The Federal Government has announced plans to replace the National Common Entrance Examination with a continuous assessment framework backed by a digital student tracking system.
Minister of Education Dr. Tunji Alausa disclosed the new direction during a press interaction in Lagos, with the Learner Identification Number (LIN) sitting at the heart of the reform. This unique digital identifier will be assigned to every student from primary school level onwards.
Dr. Alausa painted a troubling picture of the current state of pupil transitions within the public school system. Of more than 23 million children enrolled across upwards of 50,000 public primary schools nationwide, fewer than 3 million ultimately proceed to public junior secondary schools — a gap the Minister described as deeply alarming.
The LIN, he explained, is designed to close that gap by giving authorities the ability to monitor each child’s educational journey and pinpoint exactly where dropouts are occurring and why.
“If a child is expected to be in JSS1 and is not there, we will know and find out why,” the Minister said.

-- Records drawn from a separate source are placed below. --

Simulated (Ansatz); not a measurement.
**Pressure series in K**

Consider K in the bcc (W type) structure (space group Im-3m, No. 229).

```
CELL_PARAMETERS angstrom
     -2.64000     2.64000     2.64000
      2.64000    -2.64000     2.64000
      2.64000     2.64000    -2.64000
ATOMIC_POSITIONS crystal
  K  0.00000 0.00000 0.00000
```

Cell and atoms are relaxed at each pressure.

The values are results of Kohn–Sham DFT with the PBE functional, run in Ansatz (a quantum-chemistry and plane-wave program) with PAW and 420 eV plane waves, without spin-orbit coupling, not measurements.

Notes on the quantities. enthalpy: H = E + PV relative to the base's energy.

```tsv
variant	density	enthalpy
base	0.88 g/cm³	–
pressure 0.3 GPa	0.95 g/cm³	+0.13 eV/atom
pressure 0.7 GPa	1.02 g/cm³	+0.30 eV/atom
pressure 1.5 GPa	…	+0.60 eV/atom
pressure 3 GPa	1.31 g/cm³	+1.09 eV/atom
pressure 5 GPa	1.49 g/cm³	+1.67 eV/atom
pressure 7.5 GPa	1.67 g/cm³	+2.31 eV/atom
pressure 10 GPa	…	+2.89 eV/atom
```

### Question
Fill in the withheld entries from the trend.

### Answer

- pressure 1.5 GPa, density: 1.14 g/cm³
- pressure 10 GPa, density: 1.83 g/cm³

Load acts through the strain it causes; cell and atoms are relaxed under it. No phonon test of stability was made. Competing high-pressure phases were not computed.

On the examination front, the government intends to wind down the long-standing Common Entrance Examination and replace it with a Continuous Assessment (CA) model. Under this approach, students will be evaluated on the basis of cumulative performance beginning in Primary One. Crucially, assessment records will be portable — meaning they follow a child from one school to another — ensuring a consistent and complete picture of academic development, rather than one shaped by a single high-pressure test.
Acknowledging the scale of the infrastructure challenge, Dr. Alausa noted that private schools alone cannot absorb the millions of children currently locked out of secondary education. In response, the federal government is working alongside state governments to expand public school capacity through new facility development.
The Minister also flagged plans to revive and restructure the national school feeding programme as a tool for boosting both enrolment and retention. To sharpen oversight and better align the initiative with learning outcomes, management of the programme is set to be transferred from the Ministry of Humanitarian Affairs to the Federal Ministry of Education.
Taken together, Dr. Alausa said, these measures — spanning digital tracking, assessment reform, and infrastructure investment — are aimed at ensuring that no Nigerian child’s educational future is cut short by barriers to access.